Well, That Was An . . . Adventure
Peeper and I are in Texas for our belated extended-family Christmas celebration, and we didn't get here without some trials.
I waited a bit too long to book our flights, so we didn't leave until 4 pm, and were due to get in to the local-to-my-family airport around 9 pm, via Dallas.
Our flight out of Baltimore was running a bit late, but that didn't bother Peeper too much.
When we got to Dallas, we were a smidge behind, so we rushed over to our departing gate, where we learned that our second flight was delayed as well, and wasn't supposed to leave until around 9 pm.
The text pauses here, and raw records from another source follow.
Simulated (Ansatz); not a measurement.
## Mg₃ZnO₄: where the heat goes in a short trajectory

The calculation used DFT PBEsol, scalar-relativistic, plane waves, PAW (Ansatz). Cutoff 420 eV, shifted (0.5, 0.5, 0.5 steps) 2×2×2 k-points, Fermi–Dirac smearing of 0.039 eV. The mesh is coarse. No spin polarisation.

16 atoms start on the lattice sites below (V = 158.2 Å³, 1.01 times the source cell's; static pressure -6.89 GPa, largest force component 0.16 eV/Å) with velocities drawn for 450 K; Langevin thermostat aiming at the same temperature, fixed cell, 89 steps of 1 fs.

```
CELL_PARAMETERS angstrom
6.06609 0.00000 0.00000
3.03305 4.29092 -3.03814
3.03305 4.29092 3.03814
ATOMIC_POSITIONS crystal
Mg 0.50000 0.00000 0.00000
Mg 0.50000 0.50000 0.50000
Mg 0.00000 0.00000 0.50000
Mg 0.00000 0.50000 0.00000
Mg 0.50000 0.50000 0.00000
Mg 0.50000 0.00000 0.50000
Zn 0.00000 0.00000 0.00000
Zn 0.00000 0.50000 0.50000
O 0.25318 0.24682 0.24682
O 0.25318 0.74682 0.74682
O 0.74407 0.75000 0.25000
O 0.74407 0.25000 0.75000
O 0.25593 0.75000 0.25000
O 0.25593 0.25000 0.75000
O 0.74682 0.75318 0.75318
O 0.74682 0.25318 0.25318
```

After actually speaking to our pilot, who happened to be standing there, and confirming that the flight would be going, as soon as the plane that was about to leave for Houston came back, we went and got some dinner, and planned to hang out for a while.
Peeper had spotted a play area, so we went there, and she played while I monitored our flight status online and Facebooked updates to LadyKay, to be passed on to the Anonyparents. Peeper was having a blast, running around the play area, climbing on things and jumping off, "teaching the little ones" how to play, and later, watching some cartoon that involved a lot of fighting and shooting and blowing up thing and calling the enemy things like, "You Devils!"
Great. I explained to her that I had no control over this TV, but that this was not a show that she would be allowed to watch. This little speech came after I heard her exclaim to no one in particular that, "I love this show!"
While running and playing, she was doing a lot of coughing - that damn asthma thing. I had her slow down for a bit, and take a break to get it under control, and it kind of came and went.
Finally, it was about half an hour until time to board our plane, so I called her over and had her sit down on the couch to get her shoes on. She was coughing again, and I asked if she was okay. She said she was, even though she was gagging about.
Are you sure? I'm okay.
Yeah. Not so much.
More gagging, and then she threw up all over herself. Remember how we'd just had dinner? Yeah.
As she sat there, covered in her own vomit, she asked me, pitifully, "Are you going to tell somebody?"
Yes?
Who?
I don't know!
I looked around, and saw a woman dusting some furniture, so I went over and told her (across a language barrier, I'm pretty sure) what had happened, and she said she'd be there in just a minute.
I went back to Peeper and told her, "Don't move. I'm going to run get some paper towels. Don't worry, nobody will steal you like this."
By the time I came back from the bathroom with not-even-close-to-enough paper towels, the custodian was there with a towel. Peeper told me later that, "She asked me, 'Are you okay?'" (I tipped this woman ten dollars when we left.)
I stripped her down to her panties, stuffed the gross clothes into the wet bag, and carried her to the bathroom to try to clean her up. As I was wiping her down, she said, "This is the worst thing!" and "I'm sorry this happened."
Oh, no, no, baby. I am so sorry.
I got her wiped off, and into some clean panties and pants and . . . nope, that's it. I hadn't brought a clean shirt. I couldn't think of anything else to do but to hope like hell we could find a store open, and if not, just take her on the plane like that and ask for a blanket when we get on board.
As we walked to our gate, we passed one closed store after another, just taunting us with there racks and racks of shirts, behind those metal gates.
Finally, we came to one that only had their gate half way down, so I grabbed Peeper, ducked under the gate, and said, "Please help me." I explained what had happened, and asked if they could please sell me a shirt.
There were three women working behind the counter. One started in with, "Well, I don't know how we could do that . . . ." (Of course, after tipping the custodian, I no longer had enough cash for a shirt, so I would have to use a debit card.) Then one of the other women said, "I haven't closed out my register yet."
Whew.
So, we picked out the smallest shirt they had, and put it on her, and hurried off to our gate, and waiting for our turn to board.
Luckily, this was a small plane with only two seats on a row, so nobody had to sit by us, because we were pretty stinky.
She was asleep before we even took off, and I had to wake her up when we landed.
Last trip, she was happy to sit in the car with Grandma while I waited for our bag (it's a very, very small airport), but this time, she was having none of that hanging-out-with-Grandpa business. Instead, she sat in my lap and whined until the bag came out, and then whined all the way to the house.
We didn't even stop to talk to Grandma on the way in, just went straight into the shower, and then to bed.
We are glad to be here, and are looking forward to our visit, but I could think of better ways to start it off.